2008/06/26

Messiaen & Ray Charles

By the time I'd been at King's Canterbury a couple of years I had grown so alienated I'd retreated into my own world where I did little else except play the organ and occasionally get beaten for noncooperation. My active antipathy to sport meant that I was singled out for bullying in that hellish academy of barbarians.
Messiaen was my salvation. I had first encountered him throu Allan Wicks, who also taught me organ. All weekend long I'd practise on the crypt organ, and by the age of 15 I could play all Messiaen's then-published oeuvre.
I had evolved a burglary kit that included a cathedral key & a coat hanger to gain access to the main organ loft. Being insomniac, I would wait until everyone in my dorm was asleep and then leave by the fire exit from Meister Omers, adjacent to the Choir School /House, go to the cathedral & let rip for several hours. Amazingly, I was never challenged, and no enquiry was ever raised about the organ being played 'Phantom-like' at midnight.
I ran up awful music bills for my poor father at Forwoods. £60 a term when a term's boarding fees were only about £250. (Hard to believe now!) And he couldn't even pay that half the time. Psychologists will understand something of the (non-)relationship that this way of demanding my father's attention was intended to provoke. Unsuccessfully.
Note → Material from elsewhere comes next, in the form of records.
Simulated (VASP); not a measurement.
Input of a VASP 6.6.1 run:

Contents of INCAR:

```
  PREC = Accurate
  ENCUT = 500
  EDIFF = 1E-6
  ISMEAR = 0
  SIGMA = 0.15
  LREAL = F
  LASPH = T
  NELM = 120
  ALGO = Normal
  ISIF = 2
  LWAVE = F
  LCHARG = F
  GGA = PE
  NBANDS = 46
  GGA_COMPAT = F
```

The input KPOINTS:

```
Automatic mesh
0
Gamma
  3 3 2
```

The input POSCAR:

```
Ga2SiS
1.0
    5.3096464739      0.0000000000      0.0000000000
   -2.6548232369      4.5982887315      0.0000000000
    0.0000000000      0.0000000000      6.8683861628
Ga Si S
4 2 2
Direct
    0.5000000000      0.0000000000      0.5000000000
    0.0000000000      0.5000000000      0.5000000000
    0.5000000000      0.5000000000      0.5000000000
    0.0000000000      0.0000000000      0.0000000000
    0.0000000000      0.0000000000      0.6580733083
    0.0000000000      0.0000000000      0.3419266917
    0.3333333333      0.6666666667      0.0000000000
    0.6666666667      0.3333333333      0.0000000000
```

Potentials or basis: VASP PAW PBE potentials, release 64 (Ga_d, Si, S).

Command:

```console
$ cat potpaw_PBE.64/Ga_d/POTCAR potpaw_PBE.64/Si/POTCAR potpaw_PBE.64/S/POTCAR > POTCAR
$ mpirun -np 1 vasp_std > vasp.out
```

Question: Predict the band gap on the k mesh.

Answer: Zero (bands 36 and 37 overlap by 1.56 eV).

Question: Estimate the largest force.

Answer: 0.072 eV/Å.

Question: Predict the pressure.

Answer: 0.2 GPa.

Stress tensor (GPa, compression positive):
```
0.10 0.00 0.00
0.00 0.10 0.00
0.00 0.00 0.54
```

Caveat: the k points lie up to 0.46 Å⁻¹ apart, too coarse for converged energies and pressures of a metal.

When I'd first begun to compose, around the age of 12, I received no encouragement. My voice /idiom developed spontaneously under the influence of Messiaen as I learnt to play his intensely mystical organ music. Therefore I had the youthful experience of finding that exposing what was intensely meaningful for me produced indifference in everyonelse, including my parents who probably thought that composition was a just phase I'd grow out of when I needed to get a job.
This brought me to a crisis, which was essentially one of my own authenticity /self-worth: the more I followed my calling, my creative daemon, the more isolated it made me. Since those sounds that seemed most real & vivid to me aroused to response, except embarrassment, where did reality lie? The final straw for me was when I could find noone at Kings, boy or master, willing to read throu Messiaen's La quattuour pour le fin du temps with me. I just thought 'well if I'm in a parallel universe' maybe there's another one I do belong in, and if it does Messiaen must be in it. So to Paris I prepared to go.
I knew my grandfather had taken out War Bonds in my name, and discovered they'd matured & could be cashed. So I did so during the holidays & returned to school with my passport in the Easter term 1963. I could speak intelligible french – about the only thing I learnt at Kings.
Having been to the Trinité twice to hear Messiaen improvise after High Mass -wonderfully- and then seen him descend from the organ loft into a small sea of fidgety organophiles I knew I should never be able to approach him. Who was I? A a kid on the edge of a breakdown with no credentials, nothing to offer, barely able to give an account of myself. How could tell him -in french- I needed him to save my life? And if my god were to spurn me I must necessarily embrace the devil of suicide with which I had flirted constantly for at least 3 years.

The end of it was, my money ran out and I returned to England with my tail between my legs - determined on one thing only, never to submit myself to the confederacy of dunces called education. Accordingly I started work at Gala Cosmetics as a sweeper. My salvation was to meet harpsichordist Jane Clark & her composer husband Stephen Dodgson, who took me into their home and made me into a musician and a human being.
But my time in Paris was productive in another way, for I saw Ray Charles on his first European tour. Never before had I seen this level of incandescence, and rarely have I encountered it since. Ray was so attuned to his music that as a performer he seemed to be without physical limits - pure spirit. Nothing I'd absorbed about ice-race spirituality at Canterbury prepared me for a sun-race spirituality that was earthy and vibrantly sexual. Achieving a spiritual fusion between these polar antitheses of musical being, the intensely literate and the intensely intuitive, has been guiding principle of my evolution as a composer, music producer and teacher – not a superficial idiomatic synthesis, but an exploration of the nature of the energy relationship between intentionality and sound.